March 19, 2014 · 0 Comments
By James Matthews –
Final figures aren’t in, but Town staff are betting the hard winter has blown the municipal snow clearing budget.
With periods of freezing rain Wednesday morning and more snowfall predicted for Friday and Saturday, seems that Old Man Winter isn’t through with us yet.
According to the Environment Canada Weather Office, as of press time, another two centimetres of snow was predicted to fall Wednesday night.
The forecast spoke about periods of snow and local blowing snow ending this evening then partly cloudy. That’s with about another two centimetres of snow and steady near-zero temperatures that’ll freeze roads and sidewalks.
On Saturday, we could look forward to the 70 percent possibility of snow or more rain. And just so you won’t look forward to anything like a reprieve next week, Tuesday has a 40 percent chance for snow and temperatures between a minus-12 low and a minus-4 high.
There’s been much grumbling through town about the winter’s heavy snowfall and cold temperatures.
For a spell since Christmas, it seemed as if there was a 10-centimetre snow dump at least once a week.
And, if it wasn’t snow that caused no-bus days for local students, it was treacherous ice on roads and sidewalks.
And the fallout from precipitation has steadily melted municipal winter road maintenance resources, said Doug Jones, Orangeville’s public works director. The town’s public works effort was supplemented by hired contractors.
He said the snow clearing purse is set each year for an average Orangeville winter.
“But this hasn’t been a typical winter,” he said.

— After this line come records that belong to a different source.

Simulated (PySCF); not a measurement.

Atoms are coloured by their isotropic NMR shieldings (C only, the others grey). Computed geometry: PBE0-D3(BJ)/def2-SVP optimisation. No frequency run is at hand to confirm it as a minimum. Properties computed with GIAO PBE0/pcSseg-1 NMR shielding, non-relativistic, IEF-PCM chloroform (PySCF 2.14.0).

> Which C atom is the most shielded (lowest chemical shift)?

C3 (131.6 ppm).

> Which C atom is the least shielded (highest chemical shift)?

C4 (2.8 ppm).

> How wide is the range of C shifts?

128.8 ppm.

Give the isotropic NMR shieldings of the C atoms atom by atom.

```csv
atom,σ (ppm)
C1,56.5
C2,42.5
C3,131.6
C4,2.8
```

“I’m pretty confident we have exhausted all the budget for winter road maintenance.”
There is a reserve fund that can be used should this winter continue yet, as in keeping with many people’s nightmares.
That reserve is built with unused funds from past years’ snow removal budgets, he said. When possible, any surplus goes into a reserve.
He says the winter road maintenance program “is not a discretionary expenditure. We have to go out and maintain the roads.”